Micron Technology Inc.
(MU $11) posted fiscal 2Q EPS of $0.07, four cents above the Street’s estimate, with revenues increasing 15% y/y to $2.3 billion, compared to the $2.1 billion that was expected by analysts. The chipmaker said revenue from sales of DRAM products—chips used in PCs and video game consoles—declined 6% quarter-over-quarter (q/q) due to a decline in selling prices, while revenue from NAND flash products—chips used in smartphones, digital cameras, and MP3 players—rose 8% q/q as higher volumes offset a decrease in prices. Shares were nicely higher.

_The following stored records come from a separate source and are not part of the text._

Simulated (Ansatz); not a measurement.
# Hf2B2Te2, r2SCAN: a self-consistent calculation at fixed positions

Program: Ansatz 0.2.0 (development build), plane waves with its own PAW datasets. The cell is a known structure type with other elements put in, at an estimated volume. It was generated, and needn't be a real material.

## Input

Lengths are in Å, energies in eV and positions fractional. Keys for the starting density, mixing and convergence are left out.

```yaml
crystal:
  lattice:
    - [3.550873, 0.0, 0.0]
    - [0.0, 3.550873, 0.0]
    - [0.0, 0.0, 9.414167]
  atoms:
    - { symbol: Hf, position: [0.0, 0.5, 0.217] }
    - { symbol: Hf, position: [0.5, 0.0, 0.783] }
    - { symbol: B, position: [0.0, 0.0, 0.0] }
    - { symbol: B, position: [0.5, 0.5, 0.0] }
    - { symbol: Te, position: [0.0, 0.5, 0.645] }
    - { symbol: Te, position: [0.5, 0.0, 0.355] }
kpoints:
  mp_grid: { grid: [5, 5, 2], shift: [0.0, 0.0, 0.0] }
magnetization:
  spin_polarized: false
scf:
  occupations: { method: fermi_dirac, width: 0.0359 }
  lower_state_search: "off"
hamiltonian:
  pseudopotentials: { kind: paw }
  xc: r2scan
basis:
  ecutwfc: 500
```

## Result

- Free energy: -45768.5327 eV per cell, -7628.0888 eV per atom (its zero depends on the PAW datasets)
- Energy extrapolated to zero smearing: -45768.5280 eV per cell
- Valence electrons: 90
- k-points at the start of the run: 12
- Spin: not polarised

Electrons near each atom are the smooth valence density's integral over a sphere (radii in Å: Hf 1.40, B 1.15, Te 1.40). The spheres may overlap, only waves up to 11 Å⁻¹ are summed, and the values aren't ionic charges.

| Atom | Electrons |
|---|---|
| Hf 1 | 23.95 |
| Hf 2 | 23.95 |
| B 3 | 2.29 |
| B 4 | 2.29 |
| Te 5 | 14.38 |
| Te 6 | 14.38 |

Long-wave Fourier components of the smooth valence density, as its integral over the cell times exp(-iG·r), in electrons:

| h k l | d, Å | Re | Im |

Jobless claims decline, durable goods orders surprise to the downside

Weekly initial jobless claims
decreased by 5,000 to 382,000, versus last week's figure which was upwardly revised by 2,000 to 387,000, and just below the 383,000 level that economists surveyed by Bloomberg had expected. The four-week moving average, considered a smoother look at the trend in claims, declined by 1,500 to 385,250, and continuing claims ticked lower by 2,000 to 3,721,000, above the forecast of economists, which called for continuing claims to come in at 3,700,000.

Meanwhile,
durable goods orders unexpected declined, dropping 0.9% month-over-month (m/m) in February, compared to the 1.2% increase that was expected by economists, but January’s figure was upwardly revised to a 3.6% increase from a 2.7% gain. Also, ex-transportation, orders surprisingly fell, decreasing 0.6% in February, compared to the expectation of a 2.0% rise, but January’s figure was adjusted favorably, to a 3.0% decline, after the initial 3.6% drop that was reported. Meanwhile, orders for non-defense capital goods excluding aircraft, considered a good proxy for business spending, also defied expectations, falling by 1.3% in February, compared to the 4.3% increase that was anticipated, after dropping by a positively revised 6.0% in January—initially reported as a 6.9% decline.

The markets took the disappointing durable goods orders—goods meant to last at least three years—relatively in stride, possibly due to the volatile nature of the report, as illustrated by the steep upward revisions and the estimates of economists that were well off of the mark.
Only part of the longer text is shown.